Only six similar archaic vessels, or ying, are known to exist. This example, discovered in a Kent seaside bungalow, has previously unrecorded decoration.

Dating from the period 1027-771BC (the pottery core of the handle and one foot have been subjected to a thermo-luminescence test in Oxford), the vessel has been christened ‘the tiger ying’ – a reference to the auspicious felines that adorn the spout and cover.

It had been found in a Kent seaside bungalow by London dealer Alastair Gibson, who is also the Canterbury saleroom’s Asian art consultant, together with three Qing bronzes and an archive of letters and photographs relating the military history of the Evans family of Monmouthshire.
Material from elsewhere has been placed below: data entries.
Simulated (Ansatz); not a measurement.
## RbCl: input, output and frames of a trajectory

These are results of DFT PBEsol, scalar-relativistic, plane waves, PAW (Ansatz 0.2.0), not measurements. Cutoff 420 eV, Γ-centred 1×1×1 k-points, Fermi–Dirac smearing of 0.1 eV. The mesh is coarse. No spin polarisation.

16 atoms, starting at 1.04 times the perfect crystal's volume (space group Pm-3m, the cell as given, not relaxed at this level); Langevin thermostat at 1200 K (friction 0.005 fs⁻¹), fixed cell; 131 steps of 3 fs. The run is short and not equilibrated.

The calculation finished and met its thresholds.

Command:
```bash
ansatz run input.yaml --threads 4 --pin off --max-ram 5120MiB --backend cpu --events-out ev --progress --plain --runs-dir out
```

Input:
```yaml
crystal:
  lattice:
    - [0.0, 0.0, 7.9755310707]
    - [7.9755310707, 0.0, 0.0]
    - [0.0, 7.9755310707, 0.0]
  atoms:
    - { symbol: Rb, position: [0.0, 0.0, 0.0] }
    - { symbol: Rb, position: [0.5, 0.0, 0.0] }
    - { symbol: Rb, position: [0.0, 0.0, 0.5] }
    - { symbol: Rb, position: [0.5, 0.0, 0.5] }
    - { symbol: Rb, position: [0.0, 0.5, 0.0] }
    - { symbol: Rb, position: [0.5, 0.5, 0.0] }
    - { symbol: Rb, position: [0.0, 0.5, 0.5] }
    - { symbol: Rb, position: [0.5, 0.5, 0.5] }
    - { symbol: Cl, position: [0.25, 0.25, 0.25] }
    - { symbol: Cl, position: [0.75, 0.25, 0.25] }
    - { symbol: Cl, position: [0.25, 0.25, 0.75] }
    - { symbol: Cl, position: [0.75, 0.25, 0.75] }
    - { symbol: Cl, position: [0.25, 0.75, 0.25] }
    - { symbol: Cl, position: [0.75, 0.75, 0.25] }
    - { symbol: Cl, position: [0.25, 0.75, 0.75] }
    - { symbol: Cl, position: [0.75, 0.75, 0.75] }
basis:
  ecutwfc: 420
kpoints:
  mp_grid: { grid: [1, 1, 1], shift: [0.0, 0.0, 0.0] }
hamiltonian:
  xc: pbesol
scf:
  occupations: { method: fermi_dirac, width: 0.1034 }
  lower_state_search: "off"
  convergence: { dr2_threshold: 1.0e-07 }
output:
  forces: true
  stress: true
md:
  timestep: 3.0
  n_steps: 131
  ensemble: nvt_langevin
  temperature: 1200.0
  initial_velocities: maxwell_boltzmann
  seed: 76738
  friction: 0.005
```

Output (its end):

Surviving letters from its erstwhile owner, Royal Marines Captain Harry Lewis Evans (1831-83), give a vivid account of the Second Opium War including details of the infamous looting of the Yuanming Yuan, or Old Summer Palace. Despite the long provenance, the sale was predictably challenged by China’s cultural heritage department.

It said the bronze ying was an “illegally discharged cultural relic” and asked for it to be returned.

The three other bronzes in the sale took an extra £33,000. An archaistic bronze wine vessel in the Shang dynasty style (1600- 1046BC) sold for £14,000, while two late 17th or early 18th century bronze Qing ‘elephant’ censers sold for £10,000 and £9000.